Five major organizations of broadcasting companies and opposition parties called for National Communications Commission (NCC) members yesterday to stay in their posts despite the grand justices' recent ruling that a provision of the panel's organic law is unconstitutional.

Kuomintang (KMT) Legislator Joanna Lei and People First Party (PFP) spokesman Hsieh Kung-ping made the appeal following a media report that NCC members could resign en masse to protest a ruling the Council of Grand Justices (CGJ).

The CGJ ruled Friday that a section of Article 4 of the NCC Organic Law — which stipulates that the organization's members should be selected according to the ratio of seats held by each political party in the legislature — violates constitutional provisions.

NCC members held a meeting last night to discuss the relevant issues and decide whether they want to stay on.

Sources said that there was a 50-50 chance for the members to stay or quit.

They plan to make a public announcement on the final decision today.

In its ruling, made in response to a request by the Executive Yuan in January, the CGJ also said that until the current NCC is invalidated Dec. 31, 2008, none of the cases it has handled will be affected by the ruling.

Legislator Lei of the KMT said criticizing the grand justices' interfering with the legislative authority while giving unconstitutional support to the Executive Yuan (Cabinet).

The grand justices' biased ruling will only strip the impartiality and independence of the NCC, which was structured in such a way to best serve the interests of electronic media and public without favoritism, Lei said..

She said the NCC should continue operating in the interests of the public and media enterprises.

Noting that the NCC is an independent organization formally "endorsed" by the Legislative Yuan, Hsieh said the CGJ should respect public opinion on the issue.

He added that the Constitution contains no provisions stipulating that an independent regulatory agency cannot be formed by members selected according to the ratio of legislative seats held by each political party.

Hsieh claimed that the CGJ ruling is tantamount to transferring the authority to make personnel appointments for all independent organizations to the premier, which he said not only infringes upon legislative authority but also reflects political consideration by the grand justices.

"As the NCC is in charge of various far-reaching businesses, collective resignation by the NCC members will have a great impact on the local telecommunications and broadcasting service sectors," Hsieh said, voicing hope that they will act cautiously before responding to the ruling by the grand justices.

Meanwhile, five nationwide associations formed by broadcasting companies praised the professionalism and contributions of the current members as demonstrated in the past few months.

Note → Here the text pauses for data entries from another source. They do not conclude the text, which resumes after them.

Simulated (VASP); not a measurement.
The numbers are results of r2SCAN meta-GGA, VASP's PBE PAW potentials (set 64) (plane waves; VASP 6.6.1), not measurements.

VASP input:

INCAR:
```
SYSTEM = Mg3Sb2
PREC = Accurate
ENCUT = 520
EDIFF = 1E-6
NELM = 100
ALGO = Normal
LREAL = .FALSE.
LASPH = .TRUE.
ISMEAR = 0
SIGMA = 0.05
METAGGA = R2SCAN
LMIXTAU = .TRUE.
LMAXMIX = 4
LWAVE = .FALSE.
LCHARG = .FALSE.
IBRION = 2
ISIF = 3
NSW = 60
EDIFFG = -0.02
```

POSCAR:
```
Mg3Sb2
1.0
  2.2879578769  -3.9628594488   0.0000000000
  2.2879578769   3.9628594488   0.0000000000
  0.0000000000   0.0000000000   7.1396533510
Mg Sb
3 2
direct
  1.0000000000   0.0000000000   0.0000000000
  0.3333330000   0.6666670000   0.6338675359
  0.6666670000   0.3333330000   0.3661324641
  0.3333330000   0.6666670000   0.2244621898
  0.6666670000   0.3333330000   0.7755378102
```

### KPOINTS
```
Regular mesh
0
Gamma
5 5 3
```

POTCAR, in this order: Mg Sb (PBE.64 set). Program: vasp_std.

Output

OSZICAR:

They also said that the NCC members should not leave their posts at this critical juncture.

Analysts said that the government could face staggering state compensation from media firms if their normal operations, including the applications for new services and renewing business licenses.

The current administration has already been forced to reverse its decisions to suspend the licenses of several cable TV firms. The government was also forced to resume the construction of the No. 4 nuclear power plant and made financial compensation to contractors after it abruptly suspended the ongoing construction work.

Analysts said the government and taxpayers could be forced to waste a huge amount of money and valuable time again if the administration repeats the same mistakes.

The NCC's mandate includes making, amending, abolishing and implementing telecommunications policies and regulations; supervising the operations of the communication businesses, including approval of operating licenses and checking equipment; mediating in major disputes between rival businesses and protecting consumer interests; promoting international cooperation; meting out punishments; and cracking down on lawbreakers.

The ruling deals the NCC a heavy blow, which only formally began operations Feb. 22 after many twists and turns. The Executive Yuan under former Premier Frank Hsieh requested the CGJ Jan. 20 to make a constitutional ruling on the legality of the NCC Organic Law on the grounds that the law infringes upon the rights of the executive branch.